THE SENSE that the COP29 climate talks were outstaying their welcome in Baku was tangible through growing absences. Over the 30 hours between the scheduled end on Friday November 22nd and the final gavel in the early hours of Sunday morning first food, then water, then toilet paper ran out; finally fire extinguishers were slowly removed. A few dozen countries walked out, too—but they came back in time for a conclusion which, if far from inspiring, was at least better than the total breakdown that threatened.
The main purpose of the meeting was to put to bed a couple of issues left over from COPs past. In 2015, the Paris agreement struck at COP21 said the UN system needed new rules for trading carbon credits. In 2021 in Glasgow the attendees committed themselves to a “New Collective Quantified Goal” for climate finance that would go beyond Paris’s $100bn a year from north to south.

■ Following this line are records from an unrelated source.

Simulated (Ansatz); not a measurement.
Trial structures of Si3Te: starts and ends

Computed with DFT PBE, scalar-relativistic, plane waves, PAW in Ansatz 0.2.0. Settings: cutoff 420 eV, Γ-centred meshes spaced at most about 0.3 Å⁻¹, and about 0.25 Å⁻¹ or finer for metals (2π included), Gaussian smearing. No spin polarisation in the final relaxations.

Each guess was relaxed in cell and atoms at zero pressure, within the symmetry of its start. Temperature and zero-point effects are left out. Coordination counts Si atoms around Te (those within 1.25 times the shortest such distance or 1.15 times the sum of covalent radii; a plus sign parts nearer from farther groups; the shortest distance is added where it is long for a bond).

When it came to the first goal, called for by the Paris agreement, the COP approved rules that will let countries identify and authorise carbon credits (specifically Internationally Transferred Mitigation Outcomes) that can then be traded. But the timelines involved are not well defined, the transparency such systems need is not assured and countries that do things badly will not necessarily face consequences beyond having the fact pointed out.
The conference also set up an offputtingly complicated system for trading other credits as part of the Paris agreement. It includes a 5% levy on such trades that would be put to adaptation projects in developing countries. It also includes new safeguards for indigenous people. But some useful parts of previous drafts were cut, such as one meant to ensure that carbon removed from the atmosphere is locked away for centuries, if not forever.
As for climate finance, all agreed that $100bn is not enough. The most frequently cited estimate of what it would cost for developing countries (excluding China) to both end their use of fossil fuels and adapt to climate change comes from Amar Bhattacharya, Vera Songwe and Nicholas Stern of the Independent High-Level Expert Group on Climate Finance. The three economists see a need for investments of $2.3-2.5trn a year by 2030, rising to $3.1-3.5trn by 2035. Of that, they think, first $1trn and then $1.3trn will have to come from private and public sources beyond those countries.
The latter figure worked its way into the final decision, which “calls on”—a fairly weak encouragement, in UN-speak—parties to try and increase all forms of climate funding to meet it. Somewhat more forcefully, the document “decides to set a goal…of at least $300bn per year by 2035” for finance to developing countries, a number that applies to public and private money and to money from development banks. It does not explicitly say that this money should come from what the system treats as developed countries; it separately “encourages” countries in the global south to help each other.
Rich countries say the $300bn will do the vital work of unlocking the private money required to reach the larger goal by making borrowing cheaper and reducing some of the risks that make investors wary. It is in line with, though less than, the amount which the expert group says is necessary to that end: Dr Bhattacharya and his colleagues put the need at $300bn a year by 2030, and $390bn a year five years later. Wopke Hoekstra, the EU’s climate commissioner, spoke of it ushering in a “new era for climate finance”.
Poor countries were less impressed. They say that the amounts they need are much greater than those under discussion and that the degree to which the new money will encourage other investment is greatly overstated. Chandni Raina, the Indian negotiator, railed at the final plenary against both the manner in which the text on finance had been pushed through—against India’s strenuous objections—and the “paltry sum” it contained. Some bristled at the idea that contributions from countries like China could count towards the total, which they see as an attempt by the richest countries to wriggle off the hook. In the end, though, the agreement on the table was better than none at all, and nothing better seems in prospect over the years ahead.
In the end, the difference between a $300bn and a $390bn goal is small compared with how quickly the goal is reached and how efficiently the money is spent. (The previous $100bn goal took more than a decade to be met.) It is now up to all countries to manage the tricky task of integrating climate goals into their economic planning.
This is a huge task, especially for the countries with the shallowest pockets. These are also often those with the greatest need for measures to cope with hotter temperatures and more extreme weather. These are the areas where rich countries and multilateral development banks can do the most good, and where they should concentrate on channelling their funds. Shortly before dawn in Baku on Sunday Tina Stege, the Marshall Islands’ climate envoy, addressed an exhausted audience. “We are leaving with a small portion of the funding climate-vulnerable countries urgently need,” she said. “It isn’t nearly enough. But it’s a start.”